Game Engine Black Book Postmortem
I am pleased to announce that the Game Engine Black Book about Wolfenstein 3D has shipped. It is 316 pages, full color
and made of three parts describing the hardware
of 1991, id Software tools, and the game engine internals. You can read a
preview on Google Books and buy it here:
- Amazon.com (.fr, .de, .co.uk, .ca,...).
- Google Play Books for web browsers, Android devices, and iOS devices.
It took me three years to complete this project. It had its fair share of heavy winds and bumpy roads. I thought it could benefit some writers in the making to give a postmortem and share what I learned in the process.
First attempt
I started the project in July 2014 shortly after accepting a new full-time position in California. I picked Google Doc to do the writing and Gliffy for the drawing. I worked on it every evening and by August I thought
I would have a 140 pages booklet within an other month. I updated the status on my website as "almost done". I uploaded the PDF on createspace.com, ordered a proof print and the result was horrible. The screenshots had lost all their pixels and my drawings were blurry. On the left is what I saw on my screen and on the right is what I saw once printed. Notice on the right how bilinear filtering blurred the pixels.

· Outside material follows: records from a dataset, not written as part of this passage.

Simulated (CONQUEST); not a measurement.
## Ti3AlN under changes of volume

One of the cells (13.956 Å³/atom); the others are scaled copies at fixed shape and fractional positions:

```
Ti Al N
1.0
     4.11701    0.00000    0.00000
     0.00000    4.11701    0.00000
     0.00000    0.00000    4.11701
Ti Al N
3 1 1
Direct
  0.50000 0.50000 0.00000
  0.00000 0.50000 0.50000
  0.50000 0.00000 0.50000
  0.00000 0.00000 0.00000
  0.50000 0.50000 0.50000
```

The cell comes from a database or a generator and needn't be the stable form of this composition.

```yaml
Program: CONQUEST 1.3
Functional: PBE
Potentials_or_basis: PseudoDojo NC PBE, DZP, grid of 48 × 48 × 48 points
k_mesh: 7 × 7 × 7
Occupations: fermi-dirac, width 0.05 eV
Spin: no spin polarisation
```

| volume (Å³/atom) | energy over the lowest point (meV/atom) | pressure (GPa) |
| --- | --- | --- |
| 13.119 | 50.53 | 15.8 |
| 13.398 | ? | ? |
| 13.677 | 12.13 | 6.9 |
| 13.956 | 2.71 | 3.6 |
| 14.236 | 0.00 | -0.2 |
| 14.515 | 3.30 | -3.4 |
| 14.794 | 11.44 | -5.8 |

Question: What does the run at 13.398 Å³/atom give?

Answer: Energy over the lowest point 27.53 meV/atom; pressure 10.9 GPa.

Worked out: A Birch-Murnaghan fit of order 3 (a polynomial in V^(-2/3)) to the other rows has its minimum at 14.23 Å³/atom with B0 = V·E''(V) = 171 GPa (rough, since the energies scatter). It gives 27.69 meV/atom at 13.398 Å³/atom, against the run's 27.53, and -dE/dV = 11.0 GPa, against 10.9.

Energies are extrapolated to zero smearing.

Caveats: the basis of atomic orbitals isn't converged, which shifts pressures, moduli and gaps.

I knew about the 300 dpi rule and I confidently ignored it, assuming printer would use "nearest neighbor" magnification. It turns out some printer use nearest neighbor and some use bilinear filtering. createspace.com did not do what I was hoping for. The solution was to upscale assets and use vectorial format for drawings instead of rasterized format. I started converting the assets and the GUI did not like it. It could takes seconds to scroll to the next page. To use a web-based tool to edit a book featuring hundreds of screenshots in 2250x1400 like the Game Engine Black Book was a BAD idea. I ran into other limitations like no support for vectorial drawings and no possibility to pick the page color. I was clearly not using the right tool for the job.
Switching tools
I googled around to find out what technical authors used. Something that would be more adapted to my niche usecase. I ended up dropping WYSIWYG and go minimalistic with Sublime Text editor, pdfLatex to compile tex into PDF, Inkscape for vectorial drawings and GitHub for source control. With this setup I was able to create new command in LateX to use lightweight 75 DPI assets while writing and swap the command definition to use 300 DPI assets when compiling the book for printing. From typing to compiling the PDF, everything was fast.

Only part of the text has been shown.